National Chocolate Week: Day 2 – Harvesting, Fermenting & Drying

Only about 1% to 3% of the delicate little cocoa flowers on a tree go on to produce cocoa pods. Unusually, pods grow direct from the trunk and main branches and they do it throughout the year, taking about six months to grow into mature pods. We harvest twice a year – the main one happens between November and February and there’s a smaller one between April and June. Unfortunately, Hurricane Tomaz, which hit Saint Lucia on 30th October last year robbed us of our main crop – we’re hoping for a bumper crop this year as Mother Nature has a habit of compensating!
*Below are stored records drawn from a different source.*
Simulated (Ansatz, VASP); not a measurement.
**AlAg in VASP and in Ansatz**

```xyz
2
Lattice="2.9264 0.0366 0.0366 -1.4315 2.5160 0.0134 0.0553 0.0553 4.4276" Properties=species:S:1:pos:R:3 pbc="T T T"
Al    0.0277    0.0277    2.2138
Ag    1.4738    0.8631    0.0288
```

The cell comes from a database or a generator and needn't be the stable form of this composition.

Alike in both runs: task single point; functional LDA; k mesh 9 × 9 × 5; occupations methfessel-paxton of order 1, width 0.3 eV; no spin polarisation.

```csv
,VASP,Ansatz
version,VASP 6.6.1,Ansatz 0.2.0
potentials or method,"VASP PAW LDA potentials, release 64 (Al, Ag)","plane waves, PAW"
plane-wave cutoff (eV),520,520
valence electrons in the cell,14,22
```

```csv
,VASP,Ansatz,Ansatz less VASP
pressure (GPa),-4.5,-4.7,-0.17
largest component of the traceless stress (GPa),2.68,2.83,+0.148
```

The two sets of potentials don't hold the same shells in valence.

The pods are picked when they’re ripe and left to rest for three or so days, after which they are ‘cracked’ (chopped open with great skill using sharp machetes). The empty pods are used as organic fertiliser around the estate while the seeds and pulp are scooped out and placed in wooden boxes in the fermentation shed. It’s a crucial, seven-day process by which the beans undergo a chemical reaction and the foundations of future chocolate flavours are laid. We turn the box every two days using wooden cocoa paddles, gathering temperature data at each turn – the beans can reach 50ºC.

After seven days, the beans are turned out onto trays to dry in the warm Saint Lucian sun. At Rabot Estate and elsewhere in the West Indies, our drying trays are on runners so they can be pushed under cover as you never know when the next tropical shower might come along. Recently, we have also started to protect our beans from the hottest part of the sun to avoid burning or over-drying them by putting them in the shade between midday and 2pm.